Bonterra has continued its long-term, disciplined approach to creating value for its investors and during the third quarter proposed a plan that if implemented will provide certainty and clarity with regards to its future. The Board of Directors and Management recommended a proposal to convert from a trust to a corporation through a plan of arrangement that includes the acquisition of Silverwing Energy Inc. (Silverwing) and the reorganization with SRX Post Holdings Inc. (SRX).

Management strongly believes that the corporate structure is better suited to the Trust's core business model of growth, capital appreciation and income generation for Unitholders. Bonterra has been successful in providing strong returns for investors, however with the federal government's introduction of trust taxation on October 31, 2006 and subsequent legislation, there has been diminished value associated with the income trust structure with negative impacts including prolonged depression in trust unit prices, decreased access to capital and a limited ability to grow based on the "normal growth" guidelines.

The plan of arrangement was overwhelmingly approved by over 99 percent of Unitholders at the special meeting held on October 16, 2008 and the plan implementation date is expected to be on or about November 12, 2008 after further diligence with regard to the SRX transaction.

Selected benefits of the new corporate structure include:

- The ability to continue to provide income oriented investors with a substantial cash yield. Bonterra intends to continue with a cash dividend policy similar to that followed by the Trust, subject to commodity prices and volumes of production, while allowing Bonterra to aggressively pursue growth opportunities;

- Substantial tax pools of approximately $450 million which will allow Bonterra to extend its taxable horizon to approximately 2015, depending on commodity prices.

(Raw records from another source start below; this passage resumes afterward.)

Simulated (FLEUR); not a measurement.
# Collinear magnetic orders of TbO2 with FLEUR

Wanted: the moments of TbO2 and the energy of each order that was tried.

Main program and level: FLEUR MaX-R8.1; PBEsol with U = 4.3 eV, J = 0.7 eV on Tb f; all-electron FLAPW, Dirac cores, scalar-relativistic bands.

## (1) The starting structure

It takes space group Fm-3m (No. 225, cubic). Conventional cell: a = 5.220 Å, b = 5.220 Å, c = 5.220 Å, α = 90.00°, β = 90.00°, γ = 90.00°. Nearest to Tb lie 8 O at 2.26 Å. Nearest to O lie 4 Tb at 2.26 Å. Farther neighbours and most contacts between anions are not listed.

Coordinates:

- Higher after-tax earnings for investors as dividends are taxed at lower rates than distributions;

- Access to a broader domestic investor base that may result in more financing opportunities;

- Removal of the current foreign ownership limitations of 50 percent of the outstanding trust units, thereby potentially broadening the investor base internationally;

- Removal of the growth limitation which currently exists under the "normal growth" guidelines;

- The ability to increase capital investment over the next several years with a view to providing enhanced returns to investors; and Bonterra is positioned to be valued as a growth-oriented, high-dividend paying corporation with a proven history of accretive growth and long term returns for investors.

The acquisition of Silverwing provides Bonterra with a new core area and an additional 650 BOE per day of production and 2.2 MMBOE of reserves (proved plus probable). The Silverwing assets are predominantly high-working interest, largely operated properties located in northeastern British Columbia (BC). In addition, Bonterra receives 10,000 net acres of undeveloped land with the right to earn an additional 38,000 acres of non-producing lands in Alberta and BC providing the Trust with significant potential for further development.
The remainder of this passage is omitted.